Friday, February 3, 2006

Xenosaga 2's Space Motorcycle

The Xenosaga series is good, but I understand it's not perfect. Certain characters are annoying, there are quite a few points where the plot seems to get confused by itself or just get kind of stupidly random (living up to its predecessor, Xenogears, quite well). And the second in the series had a flashback to sum up a month's worth of plot in a couple scenes and 5 minutes of dialogue (again, flashbacks to Xenogears...fuck that goddamn chair). But overall I like it, and overall, I can accept or at least forgive most of its occasional badly-contrived plot twists.


But that one scene with the space motorcycle I really, really hate.

I mean, for starters, it's a fucking motorcycle. In space. Now I know that you can make nonsensical combinations of cool things that become Cool x 10 when combined. It's an internet standard, and usually involves Russian Communists. But it does not always work. And this is one place where it does not. It is just mind-bogglingly stupid. I am no fan of Xenogears by any stretch of imagination, but I readily admit that none of its many outright ridiculous plot devices and twists even compare to this. KOSMOS's space bike is just a monument to idiocy, a shining, reeking statue carved from mistaken originality, radiantly glimmering in its message of "It Seemed Like A Good Idea When I Was Writing The Script Last Night After The Bartender Told Me I'd Had Enough," and "I Liked The Part In The Movie Where Utena Turned Into A Car."

But it's not the sheer stupidity that really gets me about it. I've suffered almost as badly contrived ideas in FF8 and Chrono Cross and not developed a sheer hatred for either game (dislike, yes, but not hatred). It's the fact that it destroys what could have easily been the most deep and touching moment in the entire game. Shion's gotten herself in trouble half a galaxy away, is desperately calling for someone to help her. Back at the HQ, countless miles away, KOSMOS suddenly turns on, and states that Shion needs her. This intense, inspiring devotion she feels is enough that she can hear it and answer its call from across the universe, even when she's disassembled to the point that she shouldn't even be capable of activation. Shion needs her, and she'll find a way to protect her even if it means breaking possibility. It's a loyalty and determination that is, as I noted before, inspiring.

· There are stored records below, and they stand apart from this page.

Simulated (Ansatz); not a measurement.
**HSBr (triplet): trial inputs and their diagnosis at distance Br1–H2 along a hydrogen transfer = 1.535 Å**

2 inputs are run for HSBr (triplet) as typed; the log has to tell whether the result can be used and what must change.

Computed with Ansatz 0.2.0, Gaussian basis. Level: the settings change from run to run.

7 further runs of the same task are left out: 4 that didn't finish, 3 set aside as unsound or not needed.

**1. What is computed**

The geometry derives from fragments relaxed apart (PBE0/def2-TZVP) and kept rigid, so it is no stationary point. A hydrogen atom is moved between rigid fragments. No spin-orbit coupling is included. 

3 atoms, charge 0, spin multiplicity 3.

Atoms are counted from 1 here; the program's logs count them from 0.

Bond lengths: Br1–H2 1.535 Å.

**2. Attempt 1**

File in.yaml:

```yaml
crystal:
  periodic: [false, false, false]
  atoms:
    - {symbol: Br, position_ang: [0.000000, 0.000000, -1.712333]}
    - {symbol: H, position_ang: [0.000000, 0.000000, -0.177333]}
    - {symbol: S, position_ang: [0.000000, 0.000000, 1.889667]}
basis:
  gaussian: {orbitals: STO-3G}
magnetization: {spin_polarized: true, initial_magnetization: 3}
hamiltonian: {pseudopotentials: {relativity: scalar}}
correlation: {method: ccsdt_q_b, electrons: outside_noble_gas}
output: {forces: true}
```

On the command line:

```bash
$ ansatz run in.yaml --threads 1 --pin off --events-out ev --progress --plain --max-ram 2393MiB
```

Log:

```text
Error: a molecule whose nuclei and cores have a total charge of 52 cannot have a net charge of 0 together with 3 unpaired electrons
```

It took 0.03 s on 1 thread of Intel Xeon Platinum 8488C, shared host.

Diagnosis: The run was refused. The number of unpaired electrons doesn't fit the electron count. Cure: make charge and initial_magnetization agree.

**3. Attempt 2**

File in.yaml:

And it was completely wiped from my mind for months because to go rescue Shion, KOSMOS conjures up, from the deep recesses of Plot Needs It, a motorcycle. For SPACE. It is so laughably idiotic that I didn't even remember how good the scene was up to that point for months.

This rant brought to you by my friend CyberlogicX, whose showing me a recent toy of Darth Vader riding a motorcycle (which is possibly even MORE stupid than KOSMOS doing it) reminded me of this scene.

Wednesday, February 1, 2006

Phantasy Star 3

So, I guess I'm gonna be at school a lot of the time this semester anyway, and I need SOMETHING to do around here besides flame those silly denizens of, and BU has this odd policy of "No" to AIM and such. So maybe I be updating this thing more than previously thought.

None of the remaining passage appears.